Making a handmade zip bag sounds complicated, doesn't it? Sure, you can buy zip pouches. But handmade pouches are affordable, simple, and easy easier than you might imagine. (Yes, even with a lining and a zipper!) While at first glance a pouch of this style seem like complicated sewing projects, put in truth they are quite simple to do.
I created this lined zippered gift pouch using a contrasting zipper and some scraps of fabric from my stash. I chose polka dots for the outside and lined my bag with a piece of vintage bedsheet. (If you've been coming here for a long time you might recognize the lining fabric from my duvet cover tutorial from a while back.)
I originally wrote this tutorial for a professional soapmaker's publication, the Saponifier, so pardon the shameless self-promotion of my organic baby care products. Put what ever you want in your pouch. LuSa or otherwise!
I will provide instructions for a 6”x7” pouch here but the variations are limitless. Once you have the hang of it, modify to any size you wish.
Gather Your Supplies
7” x 8” fabric rectangles: two in outer fabric, two in liner fabric
Coordinating 7” zipper
Cutting mat and rotary cutter (optional)
Sharp sewing shears
The first lined zip pouch I made (last winter) ended up - after three tries - with the lining on the outside and the main fabric inside. I threw up my hands and pretended that it was supposed to look like that. To save you that frustration I promise to make this simple and easy to understand. We’ll take it one step at a time and soon you’ll be making them by the dozens. Okay. Maybe not, but you could if you had enough zippers.
Step 1: Make a zipper sandwich.
Lay one piece of your exterior fabric right side up.
On top of it lay your closed zipper wrong side up (you will see the bottom of the zipper pull).

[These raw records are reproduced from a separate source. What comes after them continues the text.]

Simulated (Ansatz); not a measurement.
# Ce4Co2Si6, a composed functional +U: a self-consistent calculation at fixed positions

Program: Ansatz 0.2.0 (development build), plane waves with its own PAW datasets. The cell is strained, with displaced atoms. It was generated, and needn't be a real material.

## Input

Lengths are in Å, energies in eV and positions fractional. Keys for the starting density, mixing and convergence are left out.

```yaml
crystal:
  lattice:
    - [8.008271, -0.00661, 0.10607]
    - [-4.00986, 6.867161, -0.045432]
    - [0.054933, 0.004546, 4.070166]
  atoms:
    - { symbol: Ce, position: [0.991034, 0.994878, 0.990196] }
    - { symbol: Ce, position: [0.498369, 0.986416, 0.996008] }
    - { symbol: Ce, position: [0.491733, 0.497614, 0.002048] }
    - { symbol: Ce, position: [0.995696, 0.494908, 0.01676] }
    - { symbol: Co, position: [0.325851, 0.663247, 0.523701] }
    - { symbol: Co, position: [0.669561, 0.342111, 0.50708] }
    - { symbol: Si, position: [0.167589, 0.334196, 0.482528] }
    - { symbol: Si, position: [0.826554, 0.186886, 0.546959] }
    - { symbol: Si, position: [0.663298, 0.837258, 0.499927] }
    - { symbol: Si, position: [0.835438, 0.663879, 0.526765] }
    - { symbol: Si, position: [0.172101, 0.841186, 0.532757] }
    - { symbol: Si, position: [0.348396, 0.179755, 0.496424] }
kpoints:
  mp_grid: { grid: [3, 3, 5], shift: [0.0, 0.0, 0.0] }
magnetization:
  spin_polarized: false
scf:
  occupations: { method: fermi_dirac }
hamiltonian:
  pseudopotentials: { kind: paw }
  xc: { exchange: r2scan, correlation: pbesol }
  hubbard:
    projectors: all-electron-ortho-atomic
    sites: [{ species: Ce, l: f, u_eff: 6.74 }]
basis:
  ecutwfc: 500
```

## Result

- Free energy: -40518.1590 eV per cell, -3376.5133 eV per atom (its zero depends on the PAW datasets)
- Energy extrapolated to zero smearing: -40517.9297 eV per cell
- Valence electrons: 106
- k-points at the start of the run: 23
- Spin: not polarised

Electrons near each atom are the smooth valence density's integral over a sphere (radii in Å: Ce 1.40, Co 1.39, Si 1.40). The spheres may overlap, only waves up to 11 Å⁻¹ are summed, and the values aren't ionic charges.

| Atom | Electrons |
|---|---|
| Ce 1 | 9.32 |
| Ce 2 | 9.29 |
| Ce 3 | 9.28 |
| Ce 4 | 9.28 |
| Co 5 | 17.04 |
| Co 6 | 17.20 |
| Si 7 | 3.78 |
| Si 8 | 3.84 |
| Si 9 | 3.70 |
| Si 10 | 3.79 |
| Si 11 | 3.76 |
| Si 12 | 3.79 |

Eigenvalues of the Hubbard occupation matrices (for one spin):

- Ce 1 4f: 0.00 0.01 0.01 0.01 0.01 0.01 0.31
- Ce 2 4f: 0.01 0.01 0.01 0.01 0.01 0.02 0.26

On top of the zipper lay one piece of lining fabric wrong side up.
Align top edges and pin in place.
Open zipper three inches or so.
Step 2: Sew your first seam.
Move to your sewing machine. Using your zipper foot (check your machine’s manual if you aren’t sure which foot that is or how to use it) sew beginning at the top (open portion) of the zipper. Sew two inches. With the needle in fabric, raise presser foot and zip the zipper closed. (This will prevent your seam from having a burble in it from your presser foot wiggling around the zipper pull.) Jostle it about until you talk it into closing. You’ll get it. Now put your presser foot back down and complete your seam.
Your off to a great start. Your project should look like this:
Step 3: Repeat.
Repeat steps 1 and 2 with your remaining two pieces of fabric and the other side of the zipper. Now if I’ve been clear and you’ve been paying attention you should have something like this:
Edited to add Step 3b: Topstitch
Sew a seam along each side of your zipper to hold down the fabric and to prevent it from becoming stuck in the zipper. I did not do that on this bag, but now (late 2012) I always do. It's easy and makes the bag even more of a joy to use.
With your zipper foot still on just add a seam that sews through your lining, your zipper material, and your outer fabric. (Confused? Feel free to skip this step and move on to 4.)
Step 4: Clear your mind.
This is the part where if I think too hard about it I confuse myself. Just focus on the steps and let the bag sew itself. When we’re done it’ll be a little bit of magic as you turn your bag right side out and it all works perfectly. Trust me. It’ll be a good time.
Ready? Fantastic. Here we go.
Step 5: Sew the main seam.
Flip your fabric so that the main fabric pieces are right sides together on your left, the zipper is in the middle, and the lining fabric is right sides together on your right. Unzip your zipper ⅔ of its length. Really. I mean it. Unzip the zipper or your bag will not be a bag at all because you’ll be unable to turn it right side out.
Peek inside to make sure you have your pieces in the right place. Your bag should look something like this:
Pin around the edges if you are into precision. (I am not but you bag will probably be prettier than mine if you pin.) Sew a seam around the entire bag in one swoop (the lining and outer layer in one long seam). Leave a 3” opening in the center bottom of the lining, back-stitching at both ends. Sew right over the non-toothed ends of the zipper close to each end.
Clip all four corners close to the seam. This will give you more crisp square corners when your turn the bag right-side out.
Step 5: Turn your bag.
I love this part. Reach in through the opening in the lining and pull the entire bag right side out. You will end up with something like this:
With a point turner, crochet hook, or chopstick reach in through the opening and poke the corners out on the lining and the outer bag. Using a blindstitch (or any discreet stitch that works for you) sew the opening in the lining closed. Now push the lining down into the bag and marvel at your skills.
That wasn’t so bad, was it? And how cute is that bag? Success!